This is why openly gay, syndicated relationship-and-sex advice columnist Dan Savage started the “It Gets Better” project on YouTube.

The project consists of short, personal video posts that tell GLBT youth life gets better, and it’s growing. Hundreds of people are posting their personal stories to encourage GLBT youth that suicide is not the solution to their difficult teen years.

Savage’s own video, that features him and his partner, Terry Miller, focuses on being out at a young age and the trials and tribulations that can come before experiencing a happy life with many memories.

After the two share their experiences with intolerant Catholic schooling, Savage says in the video, “If there are 14-, 15-, 16-year-olds, 13- and 12-year-olds watching this video, what I’d love you to take away from it, really is that it gets better.”

“However bad it is now, it gets better,” he adds. “You have to live your life so that you’re around for it to get amazing.”

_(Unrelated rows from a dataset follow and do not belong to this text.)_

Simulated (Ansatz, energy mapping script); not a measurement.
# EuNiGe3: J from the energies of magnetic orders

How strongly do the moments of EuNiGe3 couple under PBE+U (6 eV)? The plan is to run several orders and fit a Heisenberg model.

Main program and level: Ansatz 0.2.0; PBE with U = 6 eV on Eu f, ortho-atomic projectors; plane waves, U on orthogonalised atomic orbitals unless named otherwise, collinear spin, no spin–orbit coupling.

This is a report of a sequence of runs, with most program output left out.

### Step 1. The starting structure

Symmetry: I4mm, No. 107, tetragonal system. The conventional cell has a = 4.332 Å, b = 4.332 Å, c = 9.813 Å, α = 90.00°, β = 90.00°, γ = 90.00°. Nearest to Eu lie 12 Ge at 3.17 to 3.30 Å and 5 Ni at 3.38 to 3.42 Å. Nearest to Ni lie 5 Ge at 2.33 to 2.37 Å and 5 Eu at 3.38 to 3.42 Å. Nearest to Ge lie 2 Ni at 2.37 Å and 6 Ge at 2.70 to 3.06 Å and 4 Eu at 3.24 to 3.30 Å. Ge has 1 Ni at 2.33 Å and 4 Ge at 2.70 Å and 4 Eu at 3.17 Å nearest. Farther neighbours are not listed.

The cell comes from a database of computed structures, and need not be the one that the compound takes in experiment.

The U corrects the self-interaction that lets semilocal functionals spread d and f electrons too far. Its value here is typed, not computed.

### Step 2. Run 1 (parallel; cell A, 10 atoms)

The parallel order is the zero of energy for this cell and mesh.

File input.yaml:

“Project Runway” host Tim Gunn posted his story to encourage GLBT youth, as did comedian and radio talk-show host Stephanie Miller and gender theorist, activist and writer Kate Bornstein.

Well-known contributors aside, the project has been an outlet for diverse voices in the GLBT and ally community. There are posts from gay parents, an openly gay Jehovah’s Witness and ex-bullies who eventually came out.

Savage told the San Francisco Chronicle he is frequently invited to speak at colleges and universities, but would never receive an invitation to speak at a high school.

“I would never get permission to talk to a gay 13-year-old boy about how great it can be to live as an openly gay adult,” Savage said in the Oct. 8 Chronicle article. “And then I thought, ‘Why am I waiting for permission, or an invitation, when there’s YouTube?’”

No one can deny the project’s uplifting message: “Hold on. Despite all of the unnecessary pain you’re dealing with as a teenager, it does get better. Live to see that day.”

The message is important, and every tormented teenager, regardless of sexual orientation or gender identity, ought to hear it from one of nearly 1,000 videos in the project. However, “It Gets Better” cannot account for an unfortunate fact that a few critics of the project have – it can take a while for things to get better, especially if the GLBT individual is really young, and things can often take a turn for the worse.

When I came out, I lost so many friends and fought back and forth with my family until I fell into a depression. I was ripe for the bullying because I appeared vulnerable. It took me years to find and create a support system.

It took five years to eventually see that it does get better. And for many youth in different geographic and social situations, it can take even longer.

Bornstein acknowledged this possibility in her own “It Gets Better” video.

“I waited this long to post here because I don’t always think it is going to get better,” Bornstein says in her video for the project. “Sometimes it gets worse, a whole lot worse than I thought it would get worse.”

But those who hang in there and eventually see the light at the end of life’s dark tunnel see that it does get better. I saw it, and so did Bornstein.

“I had to wait until I thought it would [get better]. This is a day I think it’s going to get better. It only took me a week to get to this day, so what do you know?” she says. “It got better!”

The author of “Hello Cruel World: 101 Alternatives to Suicide for Teens, Freaks and Other Outlaws,” Bornstein adds that there were six times she could remember planning out her suicide because of the pain she endured.

“Each time, I managed to find something else to do instead … I found lots of reasons to go on living, lots of ways to make life more worth living, and that’s all I’m asking you do to,” Bornstein adds.

Depressed and suicidal teens – straight, queer, trans, et cetera – are able to see and hear Bornstein and her message, along with the hundreds of other “It Gets Better” contributors who stress one thing: hope.

Even if it takes several years for things to get better, anyone who cannot recognize the hope this project brings is clueless to the fact that we as a society need it more now than ever.